It is one of the most famous quotes in all of science.
They are the words Einstein said in horror at the randomness of quantum mechanics, “Quantum mechanics is certainly imposing. But an inner voice tells me that it is not yet the real thing. The theory says a lot, but does not really bring us any closer to the secret of the “old one.” I, at any rate, am convinced that (God) does not throw dice.”
Einstein didn’t believe in God in the traditional sense. He used the symbol more as shorthand framework from which to speak of the universe in terms that are meaningful in our ordinary human experience. His point seemed to be that he couldn’t imagine randomness in a universe he wanted to see as a mathematical matrix. But Einstein lost that debate. Now every honest thinker must adjust to the fact of randomness in our universe.

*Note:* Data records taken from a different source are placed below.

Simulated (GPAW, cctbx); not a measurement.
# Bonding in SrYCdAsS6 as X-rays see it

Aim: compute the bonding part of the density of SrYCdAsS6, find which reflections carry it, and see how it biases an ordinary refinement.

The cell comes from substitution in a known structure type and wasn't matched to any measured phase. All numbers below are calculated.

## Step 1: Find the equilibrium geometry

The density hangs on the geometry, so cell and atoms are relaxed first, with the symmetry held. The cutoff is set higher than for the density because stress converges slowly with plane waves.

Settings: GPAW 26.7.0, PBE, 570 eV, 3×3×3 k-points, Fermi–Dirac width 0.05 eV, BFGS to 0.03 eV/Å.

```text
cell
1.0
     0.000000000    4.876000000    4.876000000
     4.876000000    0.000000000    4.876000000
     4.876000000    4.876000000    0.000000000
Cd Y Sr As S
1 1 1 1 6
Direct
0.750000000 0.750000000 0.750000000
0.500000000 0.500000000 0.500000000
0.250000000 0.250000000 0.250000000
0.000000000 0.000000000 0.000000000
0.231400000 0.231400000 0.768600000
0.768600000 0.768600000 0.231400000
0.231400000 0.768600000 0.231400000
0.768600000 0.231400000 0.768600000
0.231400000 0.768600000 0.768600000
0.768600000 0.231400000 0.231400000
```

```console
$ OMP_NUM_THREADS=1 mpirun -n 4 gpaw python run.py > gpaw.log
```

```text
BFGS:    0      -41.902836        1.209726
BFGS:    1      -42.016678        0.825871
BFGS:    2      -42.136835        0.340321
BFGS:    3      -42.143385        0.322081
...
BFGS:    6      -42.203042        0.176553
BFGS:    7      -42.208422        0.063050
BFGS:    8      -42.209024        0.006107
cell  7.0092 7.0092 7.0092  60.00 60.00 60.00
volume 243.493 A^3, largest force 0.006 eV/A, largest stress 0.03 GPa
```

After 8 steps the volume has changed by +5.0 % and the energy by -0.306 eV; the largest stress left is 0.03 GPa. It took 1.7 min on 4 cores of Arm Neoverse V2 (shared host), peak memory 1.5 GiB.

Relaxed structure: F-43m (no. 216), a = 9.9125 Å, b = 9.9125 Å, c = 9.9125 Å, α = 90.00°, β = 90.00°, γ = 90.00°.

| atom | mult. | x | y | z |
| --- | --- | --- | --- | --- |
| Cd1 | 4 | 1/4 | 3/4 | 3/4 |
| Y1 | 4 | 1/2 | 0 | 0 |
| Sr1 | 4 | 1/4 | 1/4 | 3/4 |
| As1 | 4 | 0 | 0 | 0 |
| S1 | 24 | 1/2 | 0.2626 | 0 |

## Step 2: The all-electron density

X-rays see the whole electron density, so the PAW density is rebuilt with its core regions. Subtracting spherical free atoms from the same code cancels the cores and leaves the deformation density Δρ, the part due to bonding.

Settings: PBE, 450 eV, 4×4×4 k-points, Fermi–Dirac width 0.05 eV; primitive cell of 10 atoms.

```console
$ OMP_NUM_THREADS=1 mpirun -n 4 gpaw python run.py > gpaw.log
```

Perhaps it is helpful to look at dice themselves. Nothing controls the roll of the dice, but the opposite sides of the dice always add up to seven. In dice, as in cards, there are patterns that a gambler learns and over time knowing the patterns make all the difference. Perhaps the universe has such constants built into what appears as random. Perhaps wisdom consists less in holding onto the belief that every event in life is predetermined, and more in learning the patterns. Perhaps the universe is like a casino where each roll of the dice is random but, over time, the house always wins.
It is understandable that Einstein would have an initial difficulty in accepting randomness, but the discovery that we are not cosmic puppets can actually be quite thrilling. No one complains of randomness on their way to Las Vegas.